Asheville, NC –
We have all heard that art and antiques can “talk” – that they speak to us about the craftsman who made them and the place they were made, and that they give us clues about the people who owned them and how they were used. For centuries, art historians have been weaving lovely stories about the makers and users of fine and beautiful objects.
Andrew Brunk, formerly of Christie’s, has admittedly been on the lookout for a Shearer piece for twenty-five years. In a romantic series of events, he finally found this particular desk from a local consignor; a friend and neighbor of his. (On a side note, he found a Shearer side table in South Carolina just weeks later, and it will be offered in Brunk’s next auction in January)
This previously undiscovered 1808 piece was not without secrets. Concealed inside the construction of this fall-front desk is a note that was pasted in by its maker, John Shearer, over 200 years ago. To read it one needs to take the back boards off, open the tambour slides in the front “just so” and use a special scanning camera that can take images in a narrow space. It’s all sounds like a network crime series. Even the world of antiques can be high-tech.
The note reads: “I made this desk for an Honest Dutchman of the name of Philip Stover in Frederick County Maryland Close by the River in the year 1808–the same year that I made John Mitchell’s desk close by Late’s? Mill? in the same County, but a biger Rascle as well as fool Is not to be found in this county than this John Mitchell. The running doors that is in this desk was made for this very Rascle’s Desk Jno. Mitchell My Name is John Shearer joiner from Edinborough North Britan Not forgetting a Sarha Skags the Bigest Whor in this county lived there at that time”
Oh dear, not very charitable Mr. Shearer. Your client must have done something that made you very mad!
John Shearer was a cabinet maker who worked in Virginia and Maryland at the turn of the 19th century, but very little is known about his life. His body of work is documented in a recent book by Elizabeth A. Davison, “The Furniture of John Shearer.” On a number of occasions, John Shearer pasted secret notes into his furniture and he was known to sign date and inscribe his work in multiple locations.
It can be traced back to the family of Charles H. Folwell of Mount Holly, NJ in the 1930’s. It may have descended from the original owner (Philip Stuber) through the Neill family family of Hagerstown, MD.

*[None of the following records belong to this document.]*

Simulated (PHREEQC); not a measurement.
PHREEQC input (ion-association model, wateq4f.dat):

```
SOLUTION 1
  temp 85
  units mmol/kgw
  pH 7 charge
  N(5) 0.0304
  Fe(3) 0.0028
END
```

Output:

This fantastic example of Early Southern furniture is proof that there is still intrigue in the antiques market. The desk sold for $354,000 to a buyer who wishes to remain anonymous until the transaction is completed. It was the top lot in the three-day sale.
Bidders flew in from all over the US and participated from over 65 countries online during Brunk’s first Friday night jewelry sale. Just in time for the holiday season, bidders fought over hundreds of lots of jewelry including modern and vintage works by makers including Tiffany & Co., Van Cleef & Arpels, Cartier, and others. The highest of the group was a lovely Aquamarine and Diamond Necklace, which ended up selling for $54,280.
A number of marvelous Russian icons drew considerable interest during the sale as well. The most notable of the group was a depiction of Christ Pantocrator with Sotheby’s provenance which brought $42,480.
Art Glass again proved sound at a Brunk Auctions sale. Tiffany, Daum Nancy, Gallé, and Lalique pieces excited bidders and often brought prices above estimates. Though it’s hard to choose a winner from such a fine selection of works, one of the most fantastic was a Daum Nancy acid-etched and hammered vase, which sold for $11,210.
Brunk experts have again demonstrated their keen eye for spotting quality Asian ephemera. Competitive bidding on Asian items led to soaring prices, once to the point where a buyer in the room jokingly yelled “Sold” in hopes that he could coax the auctioneer in to hammering down at a lower price. Starting the Sunday session out with a bang, Ding Ware and other porcelain, jade, panels, and other ephemera all brought outstanding prices.
The sale of maritime and sporting art was also a high point in the sale. Perhaps the “pick of the litter” was a Percival Rousseau depiction of four hunting dogs in a stream, which totaled $51,920.
Yet another notable work of art in the sale was a sculpture by Deborah Butterfield. It sold for $87,320.
This was Brunk’s last sale of the year. It totaled $4,361,221, and is their second highest sale total to date. The next sale at Brunk Auctions will take place on the weekend of January 18th.